Leave the money in the hands of job creators, residents

Published 8:50 am Monday, May 4, 2015

Traditionally, Beaufort County’s ad valorem or property tax funds 50 percent of our county’s $50,000,000 budget and our balance of readily spendable reserves, i.e., “The Unrestricted Fund Balance,” amounts to somewhere between 25 percent and 33 percent of total expenditures or roughly $14,000,000. However, since the tax revaluation in 2010 these metrics have begun to move upward and, if not dealt with in this month’s budget process, are set to rapidly drain money from businesses and homeowners as budget surpluses accumulate in the hands of a board of commissioners who have proven willing to pour cash into idle industrial parks, ethanol fiascos, unsellable industrial buildings and the mega jail that included everything except a vote by the taxpayers.

Before the 2010 property revaluation, ad valorem taxes brought in $25,000,000, but today’s collections are more in the neighborhood of $33,000,000 and have grown to 65 percent of total county expenditures. Since 2010, the “Unrestricted Fund Balance” has risen from $8,000,000 to $20,000,000. The combination of inflated assessments, high tax rates and tighter compliance will continue to add over $3,000,000 per year to reserves and by 2018 the commissioners’ war chest will exceed $30,000,000.

Ask yourself: Do you want that bunch of characters to have that kind of money?

In the heart of the worst recession in the last 75 years, a recession brought on by a real estate collapse, Beaufort County’s politicians are sucking record amounts of cash from homeowners and local businesses and stockpiling it as cannon fodder for their next grand plan of waste and misuse.

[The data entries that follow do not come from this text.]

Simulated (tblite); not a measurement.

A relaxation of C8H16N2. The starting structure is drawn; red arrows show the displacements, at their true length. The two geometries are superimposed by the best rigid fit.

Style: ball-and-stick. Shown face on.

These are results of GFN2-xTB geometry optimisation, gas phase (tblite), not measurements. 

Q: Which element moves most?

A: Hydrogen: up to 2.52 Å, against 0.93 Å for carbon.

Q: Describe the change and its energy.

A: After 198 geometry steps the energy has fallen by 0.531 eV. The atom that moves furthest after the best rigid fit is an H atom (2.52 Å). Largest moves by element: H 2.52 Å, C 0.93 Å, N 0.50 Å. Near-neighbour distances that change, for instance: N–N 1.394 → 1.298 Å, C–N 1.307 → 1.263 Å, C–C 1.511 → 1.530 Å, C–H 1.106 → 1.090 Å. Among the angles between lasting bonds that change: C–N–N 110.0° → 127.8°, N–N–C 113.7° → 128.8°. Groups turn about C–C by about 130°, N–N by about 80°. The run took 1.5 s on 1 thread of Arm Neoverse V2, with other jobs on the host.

To put the ad valorem tax at 53 cent per $100 of assessed value in perspective, remember that is was established half way into the recession and that property values continued to fall after the revaluation. Currently, a home revalued and assessed at $150,000 in 2010 is likely worth only 80 percent of its assessed value. The 53-cent tax rate amounts to $795 in taxes owed. However, to a new buyer willing to pay today’s price of $120,000, that $795 represents an effective property tax of 66.25 cents per $100 of actual value.

Our labor force and our number of employed are smaller today than at anytime in the last decade, real estate languishes, more people leave this county than are born into it, yet taxes are now pulling more money than ever from our economy. We do not need politicians to take our money and then pretend that they can create jobs with it. Who in their right mind would pick our county’s commissioners as investment advisors? Leave the money in the hands of PCS. They know how to create jobs. Leave the money in the hands of the businesses on Carolina Avenue and Main Street. They know how to create jobs. Leave the money with homeowners. They have spending and investment plans of their own. We do not need politicians to help manage our money.

Our ad valorem tax rate is simply too high. It is a dead weight on real estate and employment.

Warren Smith is a Beaufort County resident.